Kishkumen wrote: ↑Fri Jul 10, 2020 3:40 pm
IHAQ, I think I understand the point Gee is making here, and I don't know that it is entirely off base. Now, we can argue about how important it is or should be that people understand the LDS gospel. We can also fairly critique Gee for perhaps implying, intentionally or not, that apostates are stupid or misinformed, but I think it is fair to make the argument that many people who leave do so with an incomplete understanding of Mormonism. I think it is also fair for Gee to point out that some people have stronger spiritual convictions than others.
Of course, many of us can say that the LDS Church does not really facilitate an accurate or full understanding of Mormonism anyways, and that such an understanding really leads to the conclusion that the whole thing is garbage.
But I can see how a deeply committed believer who knows an awful lot about Mormonism might measure the knowledge of many leave-takers as severely wanting.

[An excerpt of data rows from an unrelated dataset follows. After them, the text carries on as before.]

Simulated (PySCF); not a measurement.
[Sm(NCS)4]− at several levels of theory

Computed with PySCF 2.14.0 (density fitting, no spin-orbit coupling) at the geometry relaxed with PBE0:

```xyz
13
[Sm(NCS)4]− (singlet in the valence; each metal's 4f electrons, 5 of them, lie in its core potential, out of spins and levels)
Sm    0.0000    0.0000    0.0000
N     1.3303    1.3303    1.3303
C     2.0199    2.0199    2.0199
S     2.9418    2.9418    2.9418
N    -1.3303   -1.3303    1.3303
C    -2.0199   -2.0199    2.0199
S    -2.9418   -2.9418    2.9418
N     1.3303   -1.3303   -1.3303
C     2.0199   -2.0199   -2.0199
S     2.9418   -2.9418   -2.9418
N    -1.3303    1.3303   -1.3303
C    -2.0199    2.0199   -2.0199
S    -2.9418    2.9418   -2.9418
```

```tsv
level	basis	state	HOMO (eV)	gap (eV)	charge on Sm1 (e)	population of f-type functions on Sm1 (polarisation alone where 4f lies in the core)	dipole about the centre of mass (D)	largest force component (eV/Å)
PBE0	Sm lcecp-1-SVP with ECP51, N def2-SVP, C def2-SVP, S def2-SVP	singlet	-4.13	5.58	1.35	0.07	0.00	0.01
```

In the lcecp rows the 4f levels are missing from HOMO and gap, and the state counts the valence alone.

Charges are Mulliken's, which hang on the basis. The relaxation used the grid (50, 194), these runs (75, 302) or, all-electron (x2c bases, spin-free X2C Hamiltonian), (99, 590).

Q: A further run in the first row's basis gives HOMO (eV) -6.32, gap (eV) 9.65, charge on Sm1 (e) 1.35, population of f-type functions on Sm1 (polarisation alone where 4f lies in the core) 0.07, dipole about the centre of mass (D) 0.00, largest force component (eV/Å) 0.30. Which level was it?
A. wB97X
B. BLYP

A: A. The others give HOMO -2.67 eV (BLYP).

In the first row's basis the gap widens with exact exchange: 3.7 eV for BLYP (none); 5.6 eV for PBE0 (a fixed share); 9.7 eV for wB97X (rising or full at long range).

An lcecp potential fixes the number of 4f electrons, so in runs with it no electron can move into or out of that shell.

All excellent points, but I would be one of those who argue that it is not, or should not, be all that important that people understand the LDS Gospel. The number one reason people leave the Church, even if they don't say so, is that it is not contributing to the quality of their lives. The Book of Abraham is a canary in a coal mine for some, but I really doubt that it matters at all for most people who stop being Mormon. I doubt few of them even know that the Book of Abraham is not in the Old Testament.
But why would it make a difference if they did know? Assuming that people leave with a shallow understanding of just what it is they are leaving, the case needs to be made why some deeper understanding is really what is needed. It's not clear that the Church even cares about doing that, and so we find what I think is a paraodox: historical problem are actually a benefit for the Church. Rather than having to be more attentive to members' needs (or perhaps more accurately: rather than reforming the institution so that it
can be more attentive), they will just write off a whole generation or two as insufficiently committed without ever having to do the work of persuasion: "it's not me, it's you."
The best argument against the Church's claim that you need to stay or join, and the one that is implicit in most people's leaving, has nothing to do with Mormon scripture or Mormon history or Mormon doctrine. That best argument is: living as a Mormon sucks; it has a low payoff but a high cost.
Convince us otherwise, John Gee.
Also, what a strong and relevant addition to the scholarship of the Department of Asian and Near Eastern Languages at BYU.
"As to any slivers of light or any particles of darkness of the past, we forget about them."